Bloomberg Línea — The drought affecting Brazil’s southern region will shrink the grain harvest this year, with soybean and corn crops in Paraná and Rio Grande do Sul the worst affected so far by the lack of rain.
Brazil will produce 6.7 million tons of grain less than estimated in December of last year, and of that total, 6.6 million tons correspond to just soy and corn in the country’s two southern states.
In Paraná state, the biggest loss has so far been registered in the first corn crop of the year. The December estimate of 4.2 million tons has now been revised down to 2.7 million tons, a cut of 1.5 million tons, or 35.5%, in just one month. For the second harvest however, which is still to be planted, Brazil’s National Supply Company (Conab) estimates the figure will remain the same as that released in October last year.
In the case of soybeans, which shares space with the first crop of corn in Paraná, the losses are smaller in percentage terms, but larger in absolute terms. Conab has cut its harvest forecast by 10.9%, from 20.7 million tons in December to 18.4 million tons.
In Rio Grande do Sul, the soybean crop, which was planted a little later than in Paraná, has not yet felt the effects of the drought. The expectation is that 21.2 million tons will be harvested in the 2021/22 cycle, a volume almost 1% higher than forecast in October, and 1.2% higher than last year’s production.

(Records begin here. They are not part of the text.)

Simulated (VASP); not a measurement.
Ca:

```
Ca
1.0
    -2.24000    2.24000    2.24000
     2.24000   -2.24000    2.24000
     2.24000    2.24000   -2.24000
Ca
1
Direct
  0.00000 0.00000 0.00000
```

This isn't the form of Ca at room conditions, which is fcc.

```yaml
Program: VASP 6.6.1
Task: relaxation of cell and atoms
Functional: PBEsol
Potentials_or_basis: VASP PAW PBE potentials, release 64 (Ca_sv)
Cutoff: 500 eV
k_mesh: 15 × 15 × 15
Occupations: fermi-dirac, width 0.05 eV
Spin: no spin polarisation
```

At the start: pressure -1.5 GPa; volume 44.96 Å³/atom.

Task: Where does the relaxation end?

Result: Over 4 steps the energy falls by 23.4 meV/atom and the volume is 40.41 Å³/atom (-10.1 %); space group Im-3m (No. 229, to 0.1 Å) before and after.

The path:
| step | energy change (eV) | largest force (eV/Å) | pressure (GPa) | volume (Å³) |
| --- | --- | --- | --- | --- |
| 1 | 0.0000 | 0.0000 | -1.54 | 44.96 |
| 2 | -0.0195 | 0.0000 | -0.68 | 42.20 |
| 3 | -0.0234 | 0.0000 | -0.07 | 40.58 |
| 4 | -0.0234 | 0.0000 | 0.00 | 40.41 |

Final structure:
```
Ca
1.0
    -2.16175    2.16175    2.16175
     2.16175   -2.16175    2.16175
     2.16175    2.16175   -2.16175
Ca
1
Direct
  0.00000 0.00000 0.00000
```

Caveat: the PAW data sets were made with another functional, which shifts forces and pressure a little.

However, corn production in Rio Grande do Sul has already been severely affected. Some estimates indicate that only the areas cultivated with the use of irrigation will come to harvest. Until December, Conab projected a production of 5.9 million tons, but in its January report it cut that forecast by more than 48%, revising down its expectation to a little more than 3 million tons, meaning almost 3 million tons of corn will not be harvested in the state.